While some companies charge very simple and easy to understand electricity rates, many offer plans with pricing structures that seem confusing, random or even intentionally opaque. To help clear up some of the confusion, here is a breakdown of some of the more common electricity rate plans used by retailers and electricity utilities.
Hourly Ontario Energy Price (HOEP)
Consumers often think of electricity as a given. It’s just there. However, electricity is a commodity. Its prices rise and fall due to supply, demand, and economic factors, just as the prices of stocks and other investments rise and fall.
The price of electricity changes constantly, on a second-by-second basis. In Ontario, the electricity market is overseen by the Independent Electricity System Operator (IESO). The IESO essentially keeps the market organized, making sure that sales of electricity are properly sorted according to cost, so that buyers can easily purchase the cheapest available electricity.

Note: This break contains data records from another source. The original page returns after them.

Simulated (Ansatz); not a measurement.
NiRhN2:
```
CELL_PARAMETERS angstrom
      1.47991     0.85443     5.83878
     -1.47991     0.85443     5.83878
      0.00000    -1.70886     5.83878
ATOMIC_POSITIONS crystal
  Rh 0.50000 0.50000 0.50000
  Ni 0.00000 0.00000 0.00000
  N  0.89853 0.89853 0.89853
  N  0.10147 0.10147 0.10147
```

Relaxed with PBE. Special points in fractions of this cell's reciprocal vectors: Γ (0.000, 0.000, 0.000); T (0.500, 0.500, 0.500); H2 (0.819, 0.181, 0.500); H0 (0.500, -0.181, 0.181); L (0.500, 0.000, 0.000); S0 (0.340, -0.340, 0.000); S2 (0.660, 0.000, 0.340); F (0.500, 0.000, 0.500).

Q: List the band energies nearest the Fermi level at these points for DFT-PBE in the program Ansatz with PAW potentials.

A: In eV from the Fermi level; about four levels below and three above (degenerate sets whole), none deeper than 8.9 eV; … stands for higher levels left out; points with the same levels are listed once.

The point at which buyers and sellers agree on a price is referred to as the Market Clearing Price (MCP), which is updated every five minutes. Every hour, the previous 12 MCPs are averaged together to calculate the Hourly Ontario Energy Price (HOEP).
Businesses that use large amounts of electricity purchase it wholesale according to the HOEP. Homeowners and small business owners usually pay what is called Time-Of-Use prices, which are regulated rates based on HOEP, but adds in other costs, such as transmission costs, the Global Adjustment, and other fees. To clarify, all consumers pay these additional costs. Smaller consumers just don’t see the breakdown of these fees.
Regulated Price Plan (RPP) Rates
If you see two different prices on your energy bill—one for consumption up to a certain threshold, and then a higher rate for consumption beyond that point—that means that you are on a Regulated Price Plan (RPP). Also known as a Tiered Regulated Price Plan or Tiered Pricing Plan, RPP rates are mandated by the Ontario Energy Board to give residents of Ontario access to electricity services with a predictable, stable price. Roughly 10% of Ontario residents pay RPP rates.
These prices are fixed, rather than reacting to economic influences as retail rates do. As a consequence, RPP rates are likely to be somewhat higher than retail rates, due to the need to ensure that utility companies can make up for periods when energy production costs are especially high.
The 2016 RPP Rate Schedule
- Between May 1st and October 31st, electricity will cost:
- 10.3 cents per kilowatt, below a total of 600 kWh per month
- 12.1 cents per kilowatt for each kilowatt above the 600 kWh threshold
- Between November 1st and April 30th, electricity will cost:
- 10.3 cents per kilowatt, below a threshold of 1,000 kWh per month
- 12.1 cents per kilowatt for each kilowatt above the 1,000 kWh threshold
These prices are reviewed every six months by the Ontario Energy Board, and are subject to change.
The Advantages of RPP Rates
RPP is highly desirable for consumers who value predictability above all else. In addition, the cost breakdown on an RPP bill can be easier to follow than bills for retail energy or utilities that charge TOU rates.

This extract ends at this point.